What makes Skov so special? You can start with his leadership. No one questions Skov as the centerpiece of Stanford's defense and the man who gets everyone else going. You certainly would expect a fifth year guy with that much experience to be a leader on the team but what's amazing is that he has shown superior leadership from day one. From the moment Skov stepped on campus in 2009, he has been changing play calls and organizing the defense on the field, lighting a fire under his teammates on the sideline, and setting a physical tone and an example to follow in practice. Shaw and Jim Harbaugh before him have frequently gone out of their way to single out Skov as an emotional leader of the Stanford defense and the man who brings the Cardinal its energy.

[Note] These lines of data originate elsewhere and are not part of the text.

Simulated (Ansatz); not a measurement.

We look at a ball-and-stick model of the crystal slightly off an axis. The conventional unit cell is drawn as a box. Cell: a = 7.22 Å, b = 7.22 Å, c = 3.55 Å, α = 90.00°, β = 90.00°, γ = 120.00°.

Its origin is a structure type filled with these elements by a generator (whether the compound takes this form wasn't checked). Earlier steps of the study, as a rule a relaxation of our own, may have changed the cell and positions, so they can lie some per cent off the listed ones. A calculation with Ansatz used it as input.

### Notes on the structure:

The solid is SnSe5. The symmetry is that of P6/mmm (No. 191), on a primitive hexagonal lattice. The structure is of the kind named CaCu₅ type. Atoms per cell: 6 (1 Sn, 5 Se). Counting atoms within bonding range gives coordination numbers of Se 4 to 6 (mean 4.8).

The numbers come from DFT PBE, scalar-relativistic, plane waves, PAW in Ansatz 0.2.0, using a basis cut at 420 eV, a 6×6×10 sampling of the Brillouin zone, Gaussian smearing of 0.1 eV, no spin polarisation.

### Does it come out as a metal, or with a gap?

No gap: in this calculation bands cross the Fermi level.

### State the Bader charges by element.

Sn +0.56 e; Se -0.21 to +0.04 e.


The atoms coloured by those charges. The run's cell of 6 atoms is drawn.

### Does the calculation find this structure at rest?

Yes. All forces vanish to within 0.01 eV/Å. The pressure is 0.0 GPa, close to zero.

Skov's intangible leadership was never on better display than in his darkest moment, when he tore his ACL against Arizona in 2011. The outpouring of love the Stanford players showed him following that injury was just incredible. A.J. Tarpley, the man who was tasked with replacing Skov in the starting line up said at the time, "Not one of us can fill his shoes alone. He's one of those guys where, even before he was hurt, he was teaching us and trying to get us better. It's great to learn from a player like him ...We're obviously not at his level."
David Shaw espoused about Skov saying:
"He's still an emotional leader ... he said 'Coach, I'm going to be there. I'm going to be in meetings and make sure everybody is going to be doing what they should be doing. I'm going to be that extra coach and that extra motivator.' Those guys don't want to let Shayne down. If they are going to come in and take his spot, they better play at a high level."
Shaw went on to say Skov was "the heartbeat of defense." Skov could have disappeared into the night. he could have said "why me?" and sulked. he could have gone home, rehabbed on his own and focused on coming back for 2012. But, he didn't. he became an assistant coach and he did everything he possibly could to motivate his team and lead from the sideline with his knee in a brace and crutches in his armpits. Even in his lowest moment he found a way to lead and show his teammates how to win.

So you might be saying, "Okay fine he's a great leader, but is he a great player?" Um, yes. Skov has been ridiculously productive from day one. He was fourth on the Cardinal in tackles as a true freshman in 2009 and then led the Cardinal in tackles in 2010 (despite missing two games to injury) and last year in 2012 (despite being suspended for a game following his DUI arrest, are you reading this Steve Sarkisian?). he was also leading the team in tackles in 2011 at the time of his injury. All totaled, Skov has 246 total career tackles (138 solo) with another full year still to go. He might leave Stanford with as many as 350 tackles. His best season was in 2010 when he racked up 84 tackles (50 solo), 10.5 TFLs, 6.5 sacks, five pass breakups, and two forced fumbles. He punctuated that breakout year with 12 tackles and three sacks in Stanford's program defining blowout win over Virgina Tech in the Orange Bowl. Had he not missed those two games with injury, he would have easily surpassed 100 tackles. Despite coming off a devasting knee injury and looking a step slower, particularly at the beginning of the year, Skov still managed to almost mirror that 2010 production last year with 81 tackles (43 solo), nine TFLs, and 2.5 sacks.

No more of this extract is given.